The weird thing is that if I hook up my ammeter to measure the current through the motor / h-bridge, everything works perfectly. However as soon as I replace my ammeter with a standard fuse or just a piece of wire, the motor turns on for half a second and then turns off. The power to my microprocessor is still on, but the microprocessor seems to have shutdown or something since the PWM signal stops showing on my oscilloscope.

I have checked the PIC18F2550 datasheet and it says something about an autoshutdown on the PWM module for overcurrent detection, however I can't see how this applies since I have not enabled that feature nor is there any means for the microprocessor to know the current flowing through the motor.

Has anyone experienced a similar problem? Could the resistance of the ammeter have anything to do with the circuit working when the ammeter is connected?
 
technically it should work when you replace the ammeter by a wire / fuse. do you hold the terminals touching your hand when you connect the meter? check your power supply to have good DC if not it may make the processor to malfunction and make it to shutdown if the feature is built in.

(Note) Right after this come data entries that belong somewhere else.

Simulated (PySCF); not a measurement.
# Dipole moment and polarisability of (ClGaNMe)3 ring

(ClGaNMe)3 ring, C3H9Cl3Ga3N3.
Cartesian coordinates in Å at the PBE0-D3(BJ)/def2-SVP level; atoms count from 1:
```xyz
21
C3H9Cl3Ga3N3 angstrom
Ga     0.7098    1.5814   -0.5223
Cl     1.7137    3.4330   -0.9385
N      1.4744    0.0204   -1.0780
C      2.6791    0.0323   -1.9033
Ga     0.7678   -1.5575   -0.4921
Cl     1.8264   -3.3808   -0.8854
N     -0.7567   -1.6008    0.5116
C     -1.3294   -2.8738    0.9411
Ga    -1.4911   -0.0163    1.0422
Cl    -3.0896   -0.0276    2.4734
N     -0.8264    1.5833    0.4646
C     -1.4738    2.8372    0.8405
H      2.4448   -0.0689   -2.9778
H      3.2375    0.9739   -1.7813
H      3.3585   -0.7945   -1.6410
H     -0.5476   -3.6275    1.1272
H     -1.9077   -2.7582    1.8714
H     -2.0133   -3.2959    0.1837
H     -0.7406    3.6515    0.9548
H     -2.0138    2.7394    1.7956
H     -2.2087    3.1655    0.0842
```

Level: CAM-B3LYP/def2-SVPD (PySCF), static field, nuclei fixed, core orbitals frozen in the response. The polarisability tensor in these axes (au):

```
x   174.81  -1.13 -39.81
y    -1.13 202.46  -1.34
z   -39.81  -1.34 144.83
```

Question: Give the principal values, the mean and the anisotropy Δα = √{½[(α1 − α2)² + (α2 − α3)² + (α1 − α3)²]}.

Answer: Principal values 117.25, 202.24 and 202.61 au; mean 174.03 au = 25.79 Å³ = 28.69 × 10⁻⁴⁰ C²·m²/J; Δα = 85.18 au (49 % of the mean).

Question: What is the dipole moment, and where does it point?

try a small roll of coil wound on a ferrite bed (choke) and a capacitor. connect the choke in series and the capacitor (accross)after the choke. it will give quit good ripple free source.
 
Can you view one side of the motor voltage with an oscilloscope both with and without the ammeter to see if there's any difference?

It may be that the ammeter resistance is somehow stabilizing the circuit. You might try adding a small resistance approximately equal to the ammeter resistance (just measure the ammeter resistance with another multimeter).